CF2038D Divide OR Conquer

You are given an array $ [a_1, a_2, \ldots a_n] $ consisting of integers between $ 0 $ and $ 10^9 $ . You have to split this array into several segments (possibly one) in such a way that each element belongs to exactly one segment. Let the first segment be the array $ [a_{l_1}, a_{l_1 + 1}, \ldots, a_{r_1}] $ , the second segment be $ [a_{l_2}, a_{l_2+ 1}, \ldots, a_{r_2}] $ , ..., the last segment be $ [a_{l_k}, a_{l_k+ 1}, \ldots, a_{r_k}] $ . Since every element should belong to exactly one array, $ l_1 = 1 $ , $ r_k = n $ , and $ r_i + 1 = l_{i+1} $ for each $ i $ from $ 1 $ to $ k-1 $ . The split should meet the following condition: $ f([a_{l_1}, a_{l_1 + 1}, \ldots, a_{r_1}]) \le f([a_{l_2}, a_{l_2+ 1}, \ldots, a_{r_2}]) \le \dots \le f([a_{l_k}, a_{l_k+1}, \ldots, a_{r_k}]) $ , where $ f(a) $ is the bitwise OR of all elements of the array $ a $ . Calculate the number of ways to split the array, and print it modulo $ 998\,244\,353 $ . Two ways are considered different if the sequences $ [l_1, r_1, l_2, r_2, \ldots, l_k, r_k] $ denoting the splits are different.

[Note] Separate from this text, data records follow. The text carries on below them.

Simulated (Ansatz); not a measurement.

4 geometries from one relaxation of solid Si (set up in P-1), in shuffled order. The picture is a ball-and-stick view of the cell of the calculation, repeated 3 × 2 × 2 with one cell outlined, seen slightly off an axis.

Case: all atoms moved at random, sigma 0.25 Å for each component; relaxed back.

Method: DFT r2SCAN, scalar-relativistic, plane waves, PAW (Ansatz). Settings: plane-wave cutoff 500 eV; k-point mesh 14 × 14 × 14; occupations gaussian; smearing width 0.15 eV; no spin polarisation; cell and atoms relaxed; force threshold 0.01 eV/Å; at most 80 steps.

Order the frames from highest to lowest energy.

The first line contains an integer $ n $ ( $ 1 \le n \le 2 \cdot 10^5 $ ) — the length of the array $ a $ . The second line contains $ n $ integers $ a_1, a_2, \ldots, a_n $ ( $ 0 \le a_i \le 10 ^9 $ ) — the elements of the given array.

Print one integer — the number of ways to split the array, taken modulo $ 998\,244\,353 $ .

In the first two examples, every way to split the array is valid. In the third example, there are three valid ways to split the array: - $ k = 3 $ ; $ l_1 = 1, r_1 = 1, l_2 = 2, r_2 = 2, l_3 = 3, r_3 = 3 $ ; the resulting arrays are $ [3] $ , $ [4] $ , $ [6] $ , and $ 3 \le 4 \le 6 $ ; - $ k = 2 $ ; $ l_1 = 1, r_1 = 1, l_2 = 2, r_2 = 3 $ ; the resulting arrays are $ [3] $ and $ [4, 6] $ , and $ 3 \le 6 $ ; - $ k = 1 $ ; $ l_1 = 1, r_1 = 3 $ ; there will be only one array: $ [3, 4, 6] $ . If you split the array into two arrays $ [3, 4] $ and $ [6] $ , the bitwise OR of the first array is $ 7 $ , and the bitwise OR of the second array is $ 6 $ ; $ 7 > 6 $ , so this way to split the array is invalid.